Close

Software

A project log for A SUBLEQ CPU

Yet Another Minimalistic One Instruction CPU SUBLEQ means SUBtraction jump on Less than or EQual to zero.

agpcooperagp.cooper 06/03/2017 at 10:340 Comments

Software

Today I looked at Mazonka's SUBLEQ wehpage (http://mazonka.com/subleq/) and his Higher SUBLEQ webpage (http://mazonka.com/subleq/hsq.html). Higher SUBLEQ is actually a C Compiler for SUBLEQ. His site also has an on-line C Compiler, Assembler and Interpreter (http://mazonka.com/subleq/online/hsqjs.cgi). The problem with Mazonka's work is it is a bit too advanced for me at the moment.

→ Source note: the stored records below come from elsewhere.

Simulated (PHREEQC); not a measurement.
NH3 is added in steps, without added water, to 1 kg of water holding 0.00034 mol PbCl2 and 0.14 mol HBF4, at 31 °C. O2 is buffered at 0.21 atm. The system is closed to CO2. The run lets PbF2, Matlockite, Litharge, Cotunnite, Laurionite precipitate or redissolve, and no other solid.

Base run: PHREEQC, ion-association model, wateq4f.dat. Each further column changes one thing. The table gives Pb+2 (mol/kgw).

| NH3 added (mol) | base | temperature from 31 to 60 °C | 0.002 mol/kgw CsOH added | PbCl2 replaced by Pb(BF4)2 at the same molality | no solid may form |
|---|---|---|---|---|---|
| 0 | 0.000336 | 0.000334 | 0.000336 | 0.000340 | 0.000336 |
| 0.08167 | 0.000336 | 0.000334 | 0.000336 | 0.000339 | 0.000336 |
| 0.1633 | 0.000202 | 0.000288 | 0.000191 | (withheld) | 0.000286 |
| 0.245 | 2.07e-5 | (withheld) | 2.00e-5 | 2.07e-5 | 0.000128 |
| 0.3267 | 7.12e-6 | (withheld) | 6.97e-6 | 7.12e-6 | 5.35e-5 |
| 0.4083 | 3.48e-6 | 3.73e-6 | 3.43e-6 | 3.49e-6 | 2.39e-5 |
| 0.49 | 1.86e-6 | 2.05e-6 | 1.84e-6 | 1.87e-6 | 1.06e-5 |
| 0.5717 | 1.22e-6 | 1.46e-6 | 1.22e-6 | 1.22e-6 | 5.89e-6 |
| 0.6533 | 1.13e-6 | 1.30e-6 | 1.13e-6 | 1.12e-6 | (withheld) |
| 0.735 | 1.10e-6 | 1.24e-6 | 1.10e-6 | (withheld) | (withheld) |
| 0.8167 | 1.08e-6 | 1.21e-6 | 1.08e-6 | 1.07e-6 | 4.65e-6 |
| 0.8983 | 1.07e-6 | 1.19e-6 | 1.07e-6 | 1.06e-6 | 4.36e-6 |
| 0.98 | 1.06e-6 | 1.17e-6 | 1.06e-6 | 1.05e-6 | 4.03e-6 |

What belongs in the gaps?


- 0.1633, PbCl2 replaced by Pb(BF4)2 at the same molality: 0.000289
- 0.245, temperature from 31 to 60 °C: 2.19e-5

What I was really looking for was some code that I could have a look at. That I can manually step through so that I could get an idea how the language works. I came across Sandro Maffiodo "OI" webpage (http://www.assezeta.com/sandromaffiodo/oi/) which had what I wanted. His assembler syntax was very simple and yet does the job. Here is his "Hello World!":

(OI Assembler by Sandro Maffiodo
This example write hello world)
    H -2 .
    E -2 .
    L -2 .
    L -2 .
    O -2 .
    BLANK -2 .
    W -2 .
    O -2 .
    R -2 .
    L -2 .
    D -2 .
    BANG -2 -1
(ASCII characters)
    .H 72
    .E 69
    .L 76
    .O 79
    .BLANK 32
    .W 87
    .R 82
    .D 68 
    .BANG 33
So Let Have A Look

First comments start with a "(" and end with a ")".

Next the lines are for the form "A B C" (except for data) which are constants.

The SUBLEQ microcode is:

  1. subtract the value stored at address "A"
  2. from the value stored at address "B", and
  3. replace the result of the value stored at address "B".
  4. If the value stored at address "B" is less than or equal to zero then jump to address "C".

On the first code line, the "A" address is called the letter H and is a label for an address that the compiler has to work out. The actual value for H is stored at ".H" and no surprise, is the value 72 or ASCII "H".

The "-2" (or "B" address) is a special symbol for the address of the ASCII input/output port.

The "." is the jump address for the next instruction that the compiler has to work out.

Step Through

Move the value 72 or "H" (stored at at address H) to the ASCII output port (-2) then jump to the next instruction. Repeat for the remaining letter of "HELLO WORLD!".

The last letter "!" however, jumps to address "-1" which is understood to mean "halt".

Now was that so hard?

Assembler Code

Maffiodo's webpage has an assembler and an interpreter for download. He even codes a SUBLEQ interpreter in "SUBLEQ". Then he gets a compiled "C Code" SUBLEQ interpreter to run (interpret) a the "SUBLEQ" SUBLEQ interpreter that runs another "SUBLEQ" SUBLEQ interpreter that runs another "SUBLEQ" SUBLEQ interpreter that runs the "SUBLEQ" program "Hello".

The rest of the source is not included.